So how do you use this approach to your advantage – How do you make it work in your favour?

The RAF do it intuitively when they train their fast-jet pilots – and the key is ensuring that people continually oscillate in the right area.

When you learn how to fly, you start off in a relatively small, lightly powered aircraft to learn the basics. You immediately move towards ‘burn-out’ because learning a new skill can be a challenging and stressful situation.

Remember when you learnt to drive, how fast everything seemed and how easy it was to stall?

This is same experience you go through as you learn to fly.

Gradually, you start to get used to it though. You develop as you learn and you start to build the skills required to fly the plane. You start to move back to the top of the curve. Once you can fly a small aircraft, you are tested and graded. If you’re good enough, you go on to fly fast-jets.

The RAF then take you through the process again. In order to move you back towards ‘burn out’, and help you develop, they throw more power into the equation.

Increasing the power of the aircraft reduces the time you have to react. Suddenly, what worked before when you had time, no longer works. You have to adapt to the change in the environment – and that is how you learn.

It is the same process that Formula One drivers go through. They start with Go-Karts before graduating to drive more powerful vehicles.

Once the pilot has mastered the Tucano, they learn to fly a hawk and then finally a fast-jet. Once they can fly a fast-jet and have spent time as a frontline pilot, they go on to teach and the cycle repeats.

This is how you develop into a world-class pilot. It’s not an accident. It is the result of a structured process that challenges the individual to improve.

This is a principle because it can be universally applied to any type of development, you just need to learn how. In the Workplace

In the Workplace

If you have been doing the same job for four years, you have probably reached a level where you are competent. What if you do the job for another four years? Do you become twice as competent? I would argue not. Unless the role changes significantly, you are likely to be doing very similar tasks.

Now, there is nothing wrong with that and for some people they will be very happy with that situation. The point I am trying to make is that after a period of time, the ‘learning curve tails’ off and repetition starts to creep in.

I have worked with people who have proudly claimed that they have ‘twenty years of experience’ in doing a job.

But the reality is that it takes two years to get competent so it is fairer to say that they have ‘ten lots of two years worth of experience’ which is not the same thing.

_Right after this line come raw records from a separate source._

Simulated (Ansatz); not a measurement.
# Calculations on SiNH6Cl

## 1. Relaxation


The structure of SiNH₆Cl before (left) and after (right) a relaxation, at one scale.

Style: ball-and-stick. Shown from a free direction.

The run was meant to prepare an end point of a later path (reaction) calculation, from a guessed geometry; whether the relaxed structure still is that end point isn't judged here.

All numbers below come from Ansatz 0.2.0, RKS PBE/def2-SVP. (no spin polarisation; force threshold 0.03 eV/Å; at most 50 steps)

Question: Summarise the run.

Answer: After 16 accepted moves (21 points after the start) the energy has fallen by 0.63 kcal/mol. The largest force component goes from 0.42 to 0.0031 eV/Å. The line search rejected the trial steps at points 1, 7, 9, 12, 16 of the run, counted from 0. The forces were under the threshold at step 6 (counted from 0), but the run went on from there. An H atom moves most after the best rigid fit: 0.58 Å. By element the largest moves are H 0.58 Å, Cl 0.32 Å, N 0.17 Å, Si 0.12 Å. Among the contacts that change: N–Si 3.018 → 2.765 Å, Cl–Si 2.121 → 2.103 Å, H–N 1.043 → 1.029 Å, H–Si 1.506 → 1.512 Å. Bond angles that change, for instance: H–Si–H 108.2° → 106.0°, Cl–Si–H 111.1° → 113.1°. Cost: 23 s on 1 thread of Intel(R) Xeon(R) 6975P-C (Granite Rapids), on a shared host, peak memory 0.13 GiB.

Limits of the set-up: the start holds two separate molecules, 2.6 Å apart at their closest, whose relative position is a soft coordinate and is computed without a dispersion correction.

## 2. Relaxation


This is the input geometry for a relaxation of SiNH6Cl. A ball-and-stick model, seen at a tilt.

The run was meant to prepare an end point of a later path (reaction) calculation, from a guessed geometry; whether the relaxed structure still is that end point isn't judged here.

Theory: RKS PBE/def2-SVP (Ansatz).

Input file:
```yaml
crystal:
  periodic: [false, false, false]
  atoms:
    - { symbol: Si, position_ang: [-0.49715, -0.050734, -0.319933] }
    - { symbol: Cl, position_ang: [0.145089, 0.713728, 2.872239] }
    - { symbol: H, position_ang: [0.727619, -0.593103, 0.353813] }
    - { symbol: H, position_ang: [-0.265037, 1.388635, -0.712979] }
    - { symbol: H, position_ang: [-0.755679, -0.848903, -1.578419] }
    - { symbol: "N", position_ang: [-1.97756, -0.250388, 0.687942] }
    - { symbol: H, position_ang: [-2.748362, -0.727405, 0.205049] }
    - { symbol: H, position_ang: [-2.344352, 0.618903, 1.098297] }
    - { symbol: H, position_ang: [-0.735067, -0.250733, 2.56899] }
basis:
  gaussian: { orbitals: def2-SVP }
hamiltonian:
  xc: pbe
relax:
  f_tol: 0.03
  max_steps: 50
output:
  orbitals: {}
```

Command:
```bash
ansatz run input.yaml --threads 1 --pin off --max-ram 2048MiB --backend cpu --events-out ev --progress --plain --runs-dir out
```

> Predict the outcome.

If organisations want their people to perform, they have to ‘make it necessary’ for them to learn and develop. Changing roles pushes people out of their comfort zone making it necessary for them to pick up new skills and adapt to changing circumstances.

Doing the same role for years, doesn’t help an individual’s development. It also prevents someone else from moving into that role and using it to develop their skills.

This is why it is better to create a culture of internal turnover. After someone has done a job for two to three years, the organisation and the individual should be looking to make a change. They should be proactively looking to do this before the individual becomes stagnant and moves into the rust-out zone.

The point that I’m making here is that the comfort zone will kill your creativity in the long-term because once you’ve mastered the job, the ‘need to learn’ is extinguished.

If you aren’t learning, if you aren’t forced to adapt to new circumstances and change – you are dying. The rust-out zone will kill you just as quickly as ‘the burn-out zone’.

Humans need struggle to thrive. They need to be challenged and pushed to develop new skills.

But you don’t have to change jobs to develop new skills. Physical pursuits and hobbies can help you to develop.

If you want to learn about behavioural change – try changing your body. Try adding muscle or losing weight. The skills required to do this involve changing the way you behave. Learning how to do this, how to build and break habits is one of the most valuable things you can learn. Once you’ve cracked it, you can apply it to other areas of behaviour you want to change.

This is how you build character. 

For example, you can’t build willpower sat in front of the TV. You have to stress the system to create the conditions required for a change to happen.

See how far you can run without stopping. Then rest for a few days and do it again. Keep doing it until you can run 10km. Then plan to do a marathon and use the same principle to work up to it.

Increasing your running mileage is a simple way of implementing this principle. You are stressing the body so that it has to change and adapt. You are making it necessary to become fitter.

This principle can be applied to any form of development.

Create the conditions to make change necessary. Stress the system and allow it to recover.

It is how the best pilots in the world are trained. 

It is a principle you can use to become the best at whatever you want to be.